I was terrified before I got onto the plane, even though it was bound for my dream destination.
I was worried even though I knew about the beautiful things that awaited me here.
Why? I’m not entirely sure. I just know that my head fills with everything that could go wrong. It fills up until I’m so fogged with anxiety I would much rather stay home. It feels odd to type that sitting in a hotel in Osaka, but it’s true.
Perhaps that was the moment I really questioned whether, despite working in travel, I’m really a traveller. I love culture, but I hate being squished into an economy class cabin. I value the art, but I loathe the inconveniences and time delays. I’m here, and I love it. But I’m only here as it was a perk of the job. Is it my own awful tendency towards passivity that stops me from being a traveller, or is it simply not something I am drawn to? I mean the benefits of travel are fantastic, but it’s also very expensive. It takes a lot of time. Do the pros really outweigh the cons?
Being here has taken my mind off all the silly little pointlessnesses of work. With physical distance comes some mental detachment.

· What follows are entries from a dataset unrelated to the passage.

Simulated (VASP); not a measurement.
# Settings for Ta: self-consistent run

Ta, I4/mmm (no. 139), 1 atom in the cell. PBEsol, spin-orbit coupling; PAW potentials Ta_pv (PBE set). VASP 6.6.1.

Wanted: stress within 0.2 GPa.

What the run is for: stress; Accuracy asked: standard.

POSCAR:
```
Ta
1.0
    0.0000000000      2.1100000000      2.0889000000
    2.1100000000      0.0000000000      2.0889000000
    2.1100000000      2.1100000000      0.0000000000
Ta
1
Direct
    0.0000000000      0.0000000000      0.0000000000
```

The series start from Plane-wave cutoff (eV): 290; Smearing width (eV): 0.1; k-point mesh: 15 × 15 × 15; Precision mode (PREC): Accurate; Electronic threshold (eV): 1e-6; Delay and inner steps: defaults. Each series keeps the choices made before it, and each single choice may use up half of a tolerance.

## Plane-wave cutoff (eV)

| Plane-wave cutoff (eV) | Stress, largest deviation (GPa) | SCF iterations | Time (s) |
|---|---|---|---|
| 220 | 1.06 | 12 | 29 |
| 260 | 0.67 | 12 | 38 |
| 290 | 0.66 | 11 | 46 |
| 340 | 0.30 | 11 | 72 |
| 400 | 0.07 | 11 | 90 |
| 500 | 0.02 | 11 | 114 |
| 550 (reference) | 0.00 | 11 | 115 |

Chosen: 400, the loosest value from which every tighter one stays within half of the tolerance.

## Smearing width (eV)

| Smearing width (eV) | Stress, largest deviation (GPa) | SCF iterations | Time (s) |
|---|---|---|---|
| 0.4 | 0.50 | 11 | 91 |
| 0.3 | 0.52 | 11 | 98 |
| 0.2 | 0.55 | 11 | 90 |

I hope the next 10 days, as I travel across Japan, will bring me wonderful new experiences. But the worst thing, the thing I see all around me, are simply people who use travel as a means to escape their day to day life. It’s easy to pass off being well travelled as being enlightened, but in my finding they’re not the same thing. I don’t want to be a person who lives for the weekend. I don’t want to be that person who saves money to “find themselves” once a year by going travelling.
I want to be the person who loves their day to day life. Who finds interest in their friends, their career, their partner. Who is contented and successful. I want those to be the things that thrill and fulfil me, not finding escape in something I buy, even if that something is the loaded word “travel”.